But we have to ask the question, so what? What does this increase in Chinese power mean?
Political scientists argue that the rapid accumulation of power by a state will necessarily, or likely, lead to conflict. We can point to examples in the past: Germany at the end of the 19th Century; Japan in the 1920s and 1930s. And the established power in the international system often resists the rise of a new power.
So it’s not surprising that elements in the United States express worry about the rise of China. It’s not surprising that elements in China predict that the United States is going to try and contain China’s rise. It’s not surprising that the two countries are hedging against each other. There is the danger that each will assume that the other is going to treat it in a hostile way and create a kind of vicious circle.
A War Like No Other 3 CNAPS Book Launch April 26, 2007 But we should remember that this is the era of globalization, and not the era of geopolitics. A hundred years ago, 150 years ago, countries accumulated power by seizing territory. Today, countries accumulate economic power by enhancing interdependence. China’s a prime example of that. We do create economic vulnerabilities in our relationship with China, but the main one is the macroeconomic imbalance that I mentioned before.
There are other ways that conflict could occur with China. One that occurs to us is that China could get into a conflict with an ally of the United States, such as Japan. Treaty obligations would come into play. It’s not impossible. But China and Japan are in situations of co-dependence themselves, and we see the leaders of those two countries working hard to manage their tensions.
So we come to the conclusion that in this dynamic of a rising China and a status quo United States, that a lot—or most—of these issues can be managed; that the leaders of both sides understand the situation they’re dealing with. They understand this dynamic, they understand history. They understand the mutual dependence.

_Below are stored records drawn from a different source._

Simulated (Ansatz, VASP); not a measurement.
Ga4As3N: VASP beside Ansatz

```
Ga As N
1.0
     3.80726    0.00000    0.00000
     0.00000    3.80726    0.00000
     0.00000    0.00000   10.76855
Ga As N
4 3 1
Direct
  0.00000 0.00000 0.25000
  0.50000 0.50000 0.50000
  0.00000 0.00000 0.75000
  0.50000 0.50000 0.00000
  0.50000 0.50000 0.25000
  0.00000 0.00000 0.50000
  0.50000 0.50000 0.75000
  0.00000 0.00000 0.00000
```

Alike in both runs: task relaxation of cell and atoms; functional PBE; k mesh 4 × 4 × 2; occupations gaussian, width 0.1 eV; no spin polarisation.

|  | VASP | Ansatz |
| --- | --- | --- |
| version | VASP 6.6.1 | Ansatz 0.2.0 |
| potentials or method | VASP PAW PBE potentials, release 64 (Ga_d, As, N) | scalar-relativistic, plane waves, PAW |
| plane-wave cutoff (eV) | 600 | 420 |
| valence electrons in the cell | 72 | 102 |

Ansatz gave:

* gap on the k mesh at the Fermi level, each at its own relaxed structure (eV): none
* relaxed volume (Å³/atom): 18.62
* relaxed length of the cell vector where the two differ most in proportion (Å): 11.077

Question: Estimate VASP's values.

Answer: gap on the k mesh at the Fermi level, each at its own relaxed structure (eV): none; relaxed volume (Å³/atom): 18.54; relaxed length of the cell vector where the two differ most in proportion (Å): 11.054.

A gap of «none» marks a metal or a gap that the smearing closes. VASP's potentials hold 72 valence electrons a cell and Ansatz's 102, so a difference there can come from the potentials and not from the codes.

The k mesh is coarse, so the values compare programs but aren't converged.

Also, they actually understand the opportunity of great power cooperation.
China and the United States working together along with the other great powers—the European Union, perhaps Russia, perhaps India, perhaps Brazil, certainly Japan—can be a significant force for the preservation of peace and security in the world. And, indeed, these great powers have an obligation to do so.
This was the concept behind Bob Zoellick’s term “responsible stakeholder.” This is a vision that is worth pursuing.
I mentioned at the beginning that sometimes analysts have the job of calming people when they’re agitated, and other times they have the job of agitating people when they’re calm. I just provided a bit of calm, I hope.
What in this book is a message of agitation? Within this optimistic message that the United States and China together can manage China’s rise, the one issue where we worry that the United States and China might have problems is the Taiwan issue. If that is not handled well, then it could lead to conflict.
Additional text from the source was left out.